Downloadable bundles also provide a list of URLs under the files property that can be used to download the bundle's contents. When retrieving these URLs you must follow all 3xx redirects.
3.2. Update bundle details
POST https://cloud.gate.ac.uk/api/data/bundle/{bundleID}
Modify the bundle details. Currently the only modifiable "detail" is the bundle's display name.
Request format
XML | JSON |
<bundle> <name>New name</name> </bundle> | { "name":"New name" } |
Response
Exactly as for the GET case above.
4. Creating a new bundle
There are two options to create a new data bundle:
- Upload a set of files from your local machine
- Point to a set of files that are already stored in your own bucket on Amazon S3.
4.1. Uploading files to a bundle
Creating a bundle from uploaded files is a three step process. First create the empty bundle, then add files one by one, and finally close the bundle. Note that all files uploaded to a bundle must be of the same kind (all ZIP files, all WARC files, etc.) and must share the same additional settings such as file extension filters.
POST https://cloud.gate.ac.uk/api/data/bundle
Request format
XML | JSON |
<bundle> <key>value</key> ... </bundle> | { "key":"value", ... } |
Key | Value |
name | The name for the new bundle |
type | The type of files stored in this bundle, for bundles that are usable as input to an annotation job. The valid types are described in the job management API documentation |
encoding | The character encoding that an annotation job should use to read text documents out of this data bundle |
mimeTypeOverride | The MIME type that an annotation job should assume when reading documents from this bundle |
fileExtensions | (ZIP and TAR bundles only) Comma-separated list of file extensions identifying the entries within this bundle's archives that should be processed by an annotation job |
mimeTypeFilters | (ARC and WARC bundles only) Comma-separate list of MIME type prefixes that identify the entries in the archive that should be processed by an annotation job |
For full details of the type, encoding, mimeTypeOverride, fileExtensions and mimeTypeFilters options, see the job management API documentation.
Response format
As for GET bundle details above, the details of the newly created bundle.

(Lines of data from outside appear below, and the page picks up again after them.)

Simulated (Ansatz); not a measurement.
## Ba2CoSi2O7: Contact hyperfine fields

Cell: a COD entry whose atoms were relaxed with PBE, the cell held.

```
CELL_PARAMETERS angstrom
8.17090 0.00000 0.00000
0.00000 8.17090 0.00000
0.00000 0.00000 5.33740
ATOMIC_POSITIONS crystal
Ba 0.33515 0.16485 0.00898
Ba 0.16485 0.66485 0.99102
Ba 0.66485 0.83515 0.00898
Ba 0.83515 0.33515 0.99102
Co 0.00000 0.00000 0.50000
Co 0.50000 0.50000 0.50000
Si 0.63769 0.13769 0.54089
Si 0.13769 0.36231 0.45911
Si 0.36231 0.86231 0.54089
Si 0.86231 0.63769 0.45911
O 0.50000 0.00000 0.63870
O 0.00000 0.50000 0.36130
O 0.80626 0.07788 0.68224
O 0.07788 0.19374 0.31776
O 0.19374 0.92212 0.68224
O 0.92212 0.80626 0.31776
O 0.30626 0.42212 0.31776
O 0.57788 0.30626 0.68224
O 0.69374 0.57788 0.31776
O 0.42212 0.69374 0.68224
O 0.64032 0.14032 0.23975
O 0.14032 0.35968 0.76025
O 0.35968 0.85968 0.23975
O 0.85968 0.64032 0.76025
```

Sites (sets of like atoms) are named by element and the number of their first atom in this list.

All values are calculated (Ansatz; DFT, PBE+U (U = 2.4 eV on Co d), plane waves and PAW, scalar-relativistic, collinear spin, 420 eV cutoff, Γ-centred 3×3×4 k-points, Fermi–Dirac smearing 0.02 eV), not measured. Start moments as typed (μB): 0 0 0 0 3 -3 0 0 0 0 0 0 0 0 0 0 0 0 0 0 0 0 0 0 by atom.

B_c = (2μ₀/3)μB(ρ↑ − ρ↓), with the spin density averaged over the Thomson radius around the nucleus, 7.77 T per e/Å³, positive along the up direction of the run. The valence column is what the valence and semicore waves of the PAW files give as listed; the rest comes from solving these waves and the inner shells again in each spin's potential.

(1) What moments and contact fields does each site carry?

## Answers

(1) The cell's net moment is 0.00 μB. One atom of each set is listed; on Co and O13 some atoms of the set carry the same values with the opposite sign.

Once the bundle has been created you can upload files:
POST https://cloud.gate.ac.uk/api/data/bundle/{bundleID}/add
Request format
XML | JSON |
<add> <!-- file name extension should match the bundle type --> <fileName>archiveName.zip</fileName> </add> | { /* file name extension should match * the bundle type */ "fileName":"archiveName.zip" } |
Response format
XML | JSON |
<putUrl>https://....</putUrl> | { "putUrl":"https://...." } |
The putUrl is a URL to which you can upload the file using an HTTP PUT request. It will only work for a limited time, so you should upload your file to this URL immediately. A new URL is generated every time you post to the .../add URL, so if you find your PUT URL has expired simply POST again to generate a fresh one. When uploading a file to the putUrl the PUT request must have a Content-Type of "application/octet-stream" and the correct Content-Length, and must not have a Content-MD5 header.
Once all files have been successfully uploaded to their generated PUT URLs the bundle must be closed:
POST https://cloud.gate.ac.uk/api/data/bundle/{bundleID}/close
Request format
XML | JSON |
<action>close</action> | { "action":"close" } |
Response format
As for GET bundle details above, the details of the newly created bundle.
4.2. Creating a bundle to reference existing files on Amazon S3
Creating a bundle that references existing files in your own Amazon S3 bucket is a single-step operation. Note that all files referenced by a bundle must be of the same kind (all ZIP files, all WARC files, etc.), must be downloadable using the same credentials, and must share the same additional settings such as file extension filters.
POST https://cloud.gate.ac.uk/api/data/bundle
Request format
XML | JSON |
<bundle> <key>value</key> ... <accessKey>AKIA......</accessKey> <secretKey>...</secretKey> <locations> <location>s3://bucketName/key</location> ... </locations> </bundle> | { "key":"value", ... "accessKey":"AKIA......", "secretKey":"...", "locations":[ "s3://bucketName/key", ... ] } |
Key | Value |
name | The name for the new bundle |
type | The type of files stored in this bundle, for bundles that are usable as input to an annotation job. The valid types are described in the job management API documentation |
encoding | The character encoding that an annotation job should use to read text documents out of this data bundle |
mimeTypeOverride | The MIME type that an annotation job should assume when reading documents from this bundle |
fileExtensions | (ZIP and TAR bundles only) Comma-separated list of file extensions identifying the entries within this bundle's archives that should be processed by an annotation job |
mimeTypeFilters | (ARC and WARC bundles only) Comma-separate list of MIME type prefixes that identify the entries in the archive that should be processed by an annotation job |
For full details of the type, encoding, mimeTypeOverride, fileExtensions and mimeTypeFilters options, see the job management API documentation.
The S3 locations are specified as pseudo-URLs of the form s3://bucketName/key. The accessKey and secretKey parameters specify AWS credentials that should be used when GATE Cloud components need to fetch the files in the bundle. For security reasons you should not provide your AWS master credentials here, instead create an IAM user whose rights are restricted to GET requests on the objects in the bundle.
Response format
As for GET bundle details above, the details of the newly created bundle.
5. Deleting a data bundle
DELETE https://cloud.gate.ac.uk/api/data/bundle/{bundleID}
When you no longer require the data in a bundle you should delete it. For bundles that are stored in GATE Cloud managed storage you will be charged a monthly fee for each bundle based on its size, and you must delete the bundle to stop incurring charges.
For a bundle that points to objects in your own S3 bucket there are no monthly storage charges, and deleting the bundle will not delete the target objects.